Kami: A Lightweight Tool That Turns Your Terminal Into a Productivity Hub
You know that feeling when you have a dozen browser tabs open, three terminals, and a notes app all fighting for attention? Kami is a simple, open source tool that helps clean up that mess by bringing important web content right into your terminal.
Built by Tw93, Kami bridges the gap between the command line and the web in a way that feels natural for developers. It's not trying to replace your browser – it just makes specific web tasks faster and less distracting.
What It Does
Kami is a terminal-based app that displays web pages and web apps directly inside your terminal window. Think of it like a minimalist browser for the command line, but focused on utility rather than general browsing. It handles web content using your terminal's rendering capabilities, so you can read documentation, check dashboards, or monitor services without leaving your terminal.
The core idea is simple: instead of switching between your terminal and a browser, you can keep everything in one place. Kami renders pages using the terminal's built-in text and limited graphics support, optimized for developer workflows.
Why It's Cool
Keyboard-first navigation. Everything in Kami is designed to be used without a mouse. You can open links, scroll, and manage multiple pages using only your keyboard.
Minimal resource usage. Unlike Electron apps or full browsers, Kami runs in a terminal. It uses far less memory and CPU, which matters when you're already running compilers, servers, and databases.

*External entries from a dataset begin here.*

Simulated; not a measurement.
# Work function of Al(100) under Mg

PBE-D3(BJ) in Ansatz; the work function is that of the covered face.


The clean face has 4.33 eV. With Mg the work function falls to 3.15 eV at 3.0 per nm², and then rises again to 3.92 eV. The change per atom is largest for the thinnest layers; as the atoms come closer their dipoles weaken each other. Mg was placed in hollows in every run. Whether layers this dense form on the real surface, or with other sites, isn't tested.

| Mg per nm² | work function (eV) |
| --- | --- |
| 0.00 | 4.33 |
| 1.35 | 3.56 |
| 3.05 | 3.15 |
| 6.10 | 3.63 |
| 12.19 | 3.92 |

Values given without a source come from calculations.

Simple architecture. The codebase is small and written in Go. You can read the source in an afternoon. That's refreshing in a world of bloated web tools.
Customizable. You can define which pages or apps you want to load by default. Common uses include opening local dev server UIs, documentation sites, or monitoring dashboards.
Works over SSH. Since it's terminal-native, you can run Kami on a remote server and access it from anywhere. No X11 forwarding or VNC needed.
How to Try It
Getting started takes about one minute. You need Go installed (or you can download a release binary).
# Clone the repo
git clone https://github.com/tw93/Kami.git
cd Kami
# Build it
go build
# Run it
./kami
Or just download a prebuilt binary from the releases page.
Once it's running, press ? to see the help menu. Try opening a URL like https://news.ycombinator.com and watch it render in your terminal. Use j/k to scroll, Enter to follow links, and Ctrl+C to close.
Final Thoughts
Kami isn't for everyone. If you prefer graphical browsers with CSS, JavaScript, and images, you'll be frustrated. But if you live in the terminal and want to reduce context switching, it's a genuinely useful tool.
I've been using it to keep Tailwind CSS docs open while coding – it feels snappy and keeps focus where it belongs. The project is actively maintained, and the code is clean enough that you could easily fork it and add your own features.